On 4/15/16 4:05 PM, Andrei Alexandrescu wrote:
On 04/15/2016 03:13 PM, Steven Schveighoffer wrote:
On 4/15/16 2:48 PM, Andrei Alexandrescu wrote:
On 4/15/16 2:46 PM, Steven Schveighoffer wrote:
inout(T)[] overlap(T)(inout(T)[] r1, inout(T)[] r2) @trusted pure
nothrow
{
     import std.algorithm: min, max;
     auto b = max(r1.ptr, r2.ptr);
     auto e = min(r1.ptr + r1.length, r2.ptr + r2.length);
     return b < e ? b[0 .. e - b] : null;
}

Is that better or worse than the one without inout? -- Andrei

Better. It generates one implementation for all 9 combinations of
mutability. Yours generates 9 identical binary functions.

A valid but weak argument. There's been long talk about eliminating
binary identical functions in the front end (some linkers already do
it). That would be the real solution that would help cases unrelated to
inout, too.

The main argument is this:

auto overlap(T, U)(T[] r1, U[] r2) @trusted pure nothrow

Can you tell, does overlap modify any data in r1 or r2?

If you find such advertisement useless, you of course do not need inout or const.
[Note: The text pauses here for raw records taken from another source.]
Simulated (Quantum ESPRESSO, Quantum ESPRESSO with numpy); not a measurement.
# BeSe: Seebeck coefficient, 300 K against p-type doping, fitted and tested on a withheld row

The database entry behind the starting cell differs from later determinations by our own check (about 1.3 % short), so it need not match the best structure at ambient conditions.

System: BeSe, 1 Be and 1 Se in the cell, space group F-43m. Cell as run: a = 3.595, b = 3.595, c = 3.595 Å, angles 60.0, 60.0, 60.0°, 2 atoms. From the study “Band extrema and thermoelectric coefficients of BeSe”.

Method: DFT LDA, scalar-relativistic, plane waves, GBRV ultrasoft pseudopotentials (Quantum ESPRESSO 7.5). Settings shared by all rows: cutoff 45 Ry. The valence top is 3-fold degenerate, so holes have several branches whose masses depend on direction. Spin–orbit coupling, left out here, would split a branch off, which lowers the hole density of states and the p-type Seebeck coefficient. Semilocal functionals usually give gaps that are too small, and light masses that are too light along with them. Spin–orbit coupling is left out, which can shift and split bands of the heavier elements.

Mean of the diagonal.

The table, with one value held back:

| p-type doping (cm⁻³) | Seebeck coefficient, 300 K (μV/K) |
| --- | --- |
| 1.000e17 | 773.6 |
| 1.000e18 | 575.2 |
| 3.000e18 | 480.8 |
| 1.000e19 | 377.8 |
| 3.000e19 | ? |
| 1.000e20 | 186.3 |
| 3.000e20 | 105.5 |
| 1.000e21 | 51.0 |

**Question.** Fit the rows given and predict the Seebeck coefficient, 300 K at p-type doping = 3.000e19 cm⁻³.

And yours possibly depends on a bug:
https://issues.dlang.org/show_bug.cgi?id=15930

Red herring. Fixing the bug shouldn't break that code.

I don't know what the bug is. That's why I said "possibly." I was surprised your code compiled with both const/mutable parameters, but then I found the bug. It's possible it could be fixed and become correct. I'm not sure.